Mixing effects on 1S and 2S state heavy mesons in the light-front quark model

TL;DR

This paper analyzes the mass spectra and wave functions of 1S and 2S heavy mesons using the light-front quark model, emphasizing mixing effects and comparing results with experimental and lattice data.

Contribution

It introduces a detailed analysis of 1S and 2S heavy meson states including mixing effects, and provides predictions consistent with experimental observations.

Findings

Mixing angle between 1S and 2S states is around 12 degrees.

Mass of the 2S pseudoscalar D_s meson predicted to be 2600 MeV.

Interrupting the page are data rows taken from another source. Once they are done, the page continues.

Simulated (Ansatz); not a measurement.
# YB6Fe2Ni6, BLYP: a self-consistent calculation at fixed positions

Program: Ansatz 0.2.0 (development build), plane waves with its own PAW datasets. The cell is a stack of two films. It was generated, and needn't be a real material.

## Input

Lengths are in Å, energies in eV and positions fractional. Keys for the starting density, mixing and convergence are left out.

Results agree well with experimental data and lattice simulations.

Abstract

The mass spectra and wave functions of both $1S$ and $2S$ state heavy pseudoscalar ($P$) and vector ($V$) mesons are analyzed within the light-front quark model. Important empirical constraints employed in our analysis of the mass spectra and wave functions are the experimental mass-gap relation, $\Delta M_P > \Delta M_V$, where $\Delta M_{P(V)}=M^{2S}_{P(V)}-M^{1S}_{P(V)}$ and the hierarchy of the decay constants, $f_{1S}>f_{2S}$, between $1S$ and $2S$ meson states. We maintain the orthogonality of the trial wave functions of the $1S$ and $2S$ states in our variational calculation of the Hamiltonian with the Coulomb plus confining potentials and treat the hyperfine interaction perturbatively for the heavy-heavy and heavy-light $P$ and $V$ mesons due to the nature of the heavy quark symmetry. Realizing that the empirical constraints cannot be satisfied without mixing of the $1S$ and $2S$ states, we find the lower bound of the mixing angle $\theta$ between $1S$ and $2S$ states as $\theta_c = {\rm cot}^{-1}(2\sqrt{6})/2\simeq 6^{\circ}$ and obtain the optimum value of the mixing angle around $12^\circ$ to cover both the charm and bottom flavors of the heavy quark. The mixing effects are found to be more significant to the $2S$ state mesons than to the $1S$ state mesons. The properties of $1S$ and $2S$ state mesons including the mass spectra, decay constants, twist-2 distribution amplitudes, and electromagnetic form factors are computed. Our results are found to be in a good agreement with the available data and lattice simulations. In particular, the $2S$ state pseudoscalar $D_s$ meson is predicted to have a mass of $2600$ MeV, which is very close to the mass of the newly discovered $D_{s0}(2590)^+$ meson by the LHCb Collaboration. This supports the interpretation of the observed state as a radial excitation of the $D^+_s$ meson.